Review Summary: A brainiac in fact, son - you mainly lack attraction.
After Encore, Eminem just kinda started to lose it. Whatever magic was flowing through the albums from
Slim Shady LP to
The Eminem Show had fizzled out come
Encore. The best songs on
Encore felt more like holdovers from
The Eminem Show, stuff that was thrown onto another album in order to keep the length down. After
Encore, the general quality of Em's records started to go down, down, down, resulting in the mediocre
Music To Be Murdered By and the godawful
Revival, an LP so bad it barely even sounds like the king sh*t that Eminem was throwing down in the early 2000's.
Given how underwhelming Eminem's stuff became, I thought it'd be nice to walk all the way back to the winter of '96, traveling back in time to a pretty cool and interesting point in Eminem's career when he wasn't the white king of hip-hop or the failing, tryhard rapper he is now. Instead, he started out as someone in between, a young, upstart dude with a lot of talent but not a lot of polish. This resulted in
Infinite a surprisingly great album whose only real problem is the fact that it just doesn't *quite* sound like the Em we'd come to know and love.

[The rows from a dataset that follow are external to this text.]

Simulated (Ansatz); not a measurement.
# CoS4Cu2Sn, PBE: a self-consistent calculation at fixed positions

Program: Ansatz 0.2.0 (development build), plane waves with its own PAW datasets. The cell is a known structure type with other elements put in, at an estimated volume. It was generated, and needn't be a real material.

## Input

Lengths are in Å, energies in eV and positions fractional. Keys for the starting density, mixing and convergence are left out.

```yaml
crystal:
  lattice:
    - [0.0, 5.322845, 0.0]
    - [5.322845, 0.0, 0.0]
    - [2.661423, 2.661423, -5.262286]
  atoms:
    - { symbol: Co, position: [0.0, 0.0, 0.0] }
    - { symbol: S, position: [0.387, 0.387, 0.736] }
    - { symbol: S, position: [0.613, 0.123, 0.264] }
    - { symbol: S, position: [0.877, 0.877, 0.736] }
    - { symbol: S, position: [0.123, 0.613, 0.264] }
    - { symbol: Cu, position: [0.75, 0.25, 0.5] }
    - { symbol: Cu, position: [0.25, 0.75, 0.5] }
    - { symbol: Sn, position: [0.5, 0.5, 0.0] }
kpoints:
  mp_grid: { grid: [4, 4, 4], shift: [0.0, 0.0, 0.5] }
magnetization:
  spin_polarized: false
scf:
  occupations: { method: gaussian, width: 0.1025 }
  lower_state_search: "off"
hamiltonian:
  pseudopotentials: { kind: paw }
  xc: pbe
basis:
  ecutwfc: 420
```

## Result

You wouldn't think that at the start of the record, tho, because the title track is easily one of Eminem's most GOATed tracks. "Infinite" has a dope, space-like, 90s lo-fi beat and it's full of insane multisyllabic and internal rhymes like "My acapella releases plastic masterpieces through telekinesis that eases you mentally, gently, sentimentally, instrumentally with entity dementedly meant to be Infinite." Like, that's some crazy-good stuff! "Infinite" does seem to lack a theme and feels more like clever boasting, but I'll be damned if it's not *excellent* boasting; "Infinite" is both fun and super chill, and that's actually where a lot of the songs on this record exist. A lot of these songs just exude a sense of fun, and, in my eyes, the low-budget nature of the beats actually add a charming, laidback vibe to
Infinite.
"It's OK" sounds like an evening stroll through a run-down ghetto town, and the electric pianos and echoes in "Maxine" add a cool kind-of-underwater sound to the whole song. "Never 2 Far" is full of energy and features a beat I could totally hear on an old 90's video game, "313" and "Open Mic" are fire tracks where Eminem and his homies just spit verses between one another, almost like a long-form rap battle, and "Searchin" is probably the most pop Eminem's ever been, featuring an RnB vocalist singing and adding some girlish charm to the chorus... and unironic lyrics of
love delivered from Eminem, where he actually seems to want the company and intimacy of another girl instead of rapping about how much he wants to kill women, like he became notorious for later on in his career.
It's so different from Eminem's later material!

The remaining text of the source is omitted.